**RecurrentPPO (ppo_lstm) and Huggingface integration**
Breaking Changes
- Change default value for number of hyperparameter optimization trials from 10 to 500. (ernestum)
- Derive number of intermediate pruning evaluations from number of time steps (1 evaluation per 100k time steps.) (ernestum)
- Updated default --eval-freq from 10k to 25k steps
- Update default horizon to 2 for the `HistoryWrapper`
- Upgrade to Stable-Baselines3 (SB3) >= 1.6.0
- Upgrade to sb3-contrib >= 1.6.0
New Features
- Support setting PyTorch's device with thye `--device` flag (gregwar)

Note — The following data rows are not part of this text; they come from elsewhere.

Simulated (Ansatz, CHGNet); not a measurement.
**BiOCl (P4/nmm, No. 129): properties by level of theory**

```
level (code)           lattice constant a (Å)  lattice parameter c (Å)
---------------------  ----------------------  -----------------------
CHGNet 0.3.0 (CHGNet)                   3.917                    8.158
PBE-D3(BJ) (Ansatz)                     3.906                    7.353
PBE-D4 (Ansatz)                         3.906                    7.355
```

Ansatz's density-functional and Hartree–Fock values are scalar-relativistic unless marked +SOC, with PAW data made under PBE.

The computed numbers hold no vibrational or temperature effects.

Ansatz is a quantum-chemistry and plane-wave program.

- Add `--max-total-trials` parameter to help with distributed optimization. (ernestum)
- Added `vec_env_wrapper` support in the config (works the same as `env_wrapper`)
- Added Huggingface hub integration
- Added `RecurrentPPO` support (aka `ppo_lstm`)
- Added autodownload for "official" sb3 models from the hub
- Added Humanoid-v3, Ant-v3, Walker2d-v3 models for A2C (pseudo-rnd-thoughts)
- Added MsPacman models
Bug fixes
- Fix `Reacher-v3` name in PPO hyperparameter file
- Pinned ale-py==0.7.4 until new SB3 version is released
- Fix enjoy / record videos with LSTM policy
- Fix bug with environments that have a slash in their name (ernestum)
- Changed `optimize_memory_usage` to `False` for DQN/QR-DQN on Atari games,
if you want to save RAM, you need to deactivate `handle_timeout_termination`
in the `replay_buffer_kwargs`
Documentation
Other
- When pruner is set to `"none"`, use `NopPruner` instead of diverted `MedianPruner` (qgallouedec)